Turkey began voting in local elections on Sunday in a test for President Recep Tayyip Erdogan, with his party risking defeat in the capital amid an economic slowdown.
Erdogan and his Justice and Development Party (AKP) have won every vote since the party first came to power in 2002 but this time, analysts say the party could lose Ankara and even Istanbul.
Polling stations opened in Diyarbakir and other cities of eastern Turkey at 4:00 a.m. GMT, an AFP correspondent said, with voting in Istanbul, Ankara and other cities getting underway an hour later.
It is the first municipal poll since Turks approved constitutional reforms in 2017 to create an executive presidency that gave Erdogan wider powers, and follows general elections last year.

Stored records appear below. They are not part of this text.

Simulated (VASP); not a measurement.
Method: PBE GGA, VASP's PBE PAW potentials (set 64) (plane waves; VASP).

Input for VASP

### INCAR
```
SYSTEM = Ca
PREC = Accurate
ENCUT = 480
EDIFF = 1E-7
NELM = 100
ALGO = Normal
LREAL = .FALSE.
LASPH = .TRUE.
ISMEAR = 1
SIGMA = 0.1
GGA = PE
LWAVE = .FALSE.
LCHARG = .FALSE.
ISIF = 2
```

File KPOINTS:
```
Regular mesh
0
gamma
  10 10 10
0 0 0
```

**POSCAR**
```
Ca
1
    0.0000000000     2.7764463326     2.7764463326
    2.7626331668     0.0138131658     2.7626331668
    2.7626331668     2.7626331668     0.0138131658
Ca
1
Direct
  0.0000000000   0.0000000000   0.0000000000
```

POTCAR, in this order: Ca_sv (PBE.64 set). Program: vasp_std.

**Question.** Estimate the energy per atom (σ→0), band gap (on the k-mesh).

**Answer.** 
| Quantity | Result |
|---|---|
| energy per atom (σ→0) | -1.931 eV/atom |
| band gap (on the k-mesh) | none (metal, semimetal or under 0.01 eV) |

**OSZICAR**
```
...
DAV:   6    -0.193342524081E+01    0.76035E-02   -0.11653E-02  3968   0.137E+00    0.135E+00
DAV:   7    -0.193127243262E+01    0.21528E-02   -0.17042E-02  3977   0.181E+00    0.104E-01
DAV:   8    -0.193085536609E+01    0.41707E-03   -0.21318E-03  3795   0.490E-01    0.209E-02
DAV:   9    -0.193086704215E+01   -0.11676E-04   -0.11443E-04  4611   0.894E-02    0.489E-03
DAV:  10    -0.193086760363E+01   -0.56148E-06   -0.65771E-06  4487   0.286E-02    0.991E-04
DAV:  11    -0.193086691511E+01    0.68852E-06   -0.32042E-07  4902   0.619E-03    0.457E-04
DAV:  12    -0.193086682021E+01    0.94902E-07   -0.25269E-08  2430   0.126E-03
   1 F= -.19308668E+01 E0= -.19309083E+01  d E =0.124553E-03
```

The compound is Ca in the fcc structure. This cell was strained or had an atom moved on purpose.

But Erdogan, whose ability to win continuously in the ballot box is unparalleled in Turkish history, is more vulnerable with the country’s economy in recession, unemployment up and inflation in double digits.
Much of the AKP’s success has been down to his perceived economic prowess, but days before the vote, the Turkish lira has been sliding again, provoking memories of the 2018 currency crisis that badly hurt Turkish households.
Erdogan, who is aware of his potential weakness and was previously the mayor of Istanbul, has campaigned across Turkey every day though he is not on the ballot.
Since Friday, he has held more than a dozen rallies in different Istanbul districts.
Voters are to elect scores of mayors, municipal councils and other local officials.
“Citizens are suffering because of the economic problems,” Dervis Dikmen, 60, told AFP at an opposition rally in the southern city of Mersin. “Citizens cannot buy anything.”
“I’m a trader, I’m retired but I’ve never seen a downturn like this,” he said.
Charges of an unfair vote
For his supporters however, Erdogan remains the strong leader Turkey needs and they tout the country’s economic development in the decade and a half that he and the AKP have been in power.
But rights activists and even Turkey’s Western allies say that under his leadership the government has steadily eroded democracy, especially after a failed 2016 coup that led to tens of thousands of people being arrested.
The vote will be the first time since 2002 that the AKP is fielding candidates with its alliance partner, the right-wing Nationalist Movement Party (MHP).
The opposition pro-Kurdish Peoples’ Democratic Party (HDP) has refused to field candidates in several cities, saying the elections are unfair. Some of its leaders have been jailed on terror charges, accusations they reject.
Critics say that with most media either pro-government or controlled by Erdogan supporters, opposition parties campaigned at a disadvantage because Erdogan’s rallies dominated TV coverage.
For Gareth Jenkins, a non-resident senior research fellow at the Silk Road Studies Program, regardless of what happens on Sunday, “it has been several years since we have had anything resembling a fair election in Turkey.
“What has happened during the campaign for Sunday’s local elections is unprecedented and demonstrates that — unlike during its first years in power — the AKP is no longer confident of being able to win a fair election. And it is almost certainly right.”
‘Boss of economy’
The AKP aims to win Istanbul and Ankara, with Erdogan fielding his ex-prime minister and loyalist Binali Yildirim for the country’s biggest city and economic hub.
But in Ankara, Mansur Yavas — candidate for the opposition Republican People’s Party CHP and the nationalist Good Party — might have a stronger chance of winning, according to recent polls.
Looking to rally conservative Turks, Erdogan’s message targeted opponents as enemies of the country, tying them to PKK Kurdish militants.
But with inflation at just under 20 percent and unemployment at a near 10-year high in December, he has also sought to reassure voters the economy is under control.
“I am the boss of the economy right now as the president of this country,” Erdogan told a rally on Saturday. “We are in charge of the economy.”
He has described the lira’s fluctuations as part of a plot led by the United States to “corner Turkey.”
Ayse Ayata, a political science professor at Middle East Technical University, said that after the vote, “the economy will take precedence and there will certainly be significant austerity measures.”
The Turkish finance minister, Erdogan’s son-in-law Berat Albayrak, said economic reforms would be announced the week of April 8.
But Bulent Aliriza of the US-based Center for Strategic & International Studies, wrote in a report that it was still unclear whether Erdogan’s oratory skills and AKP advantages, “which invariably produced electoral success in the past, will overcome voters’ growing concerns over the economy.”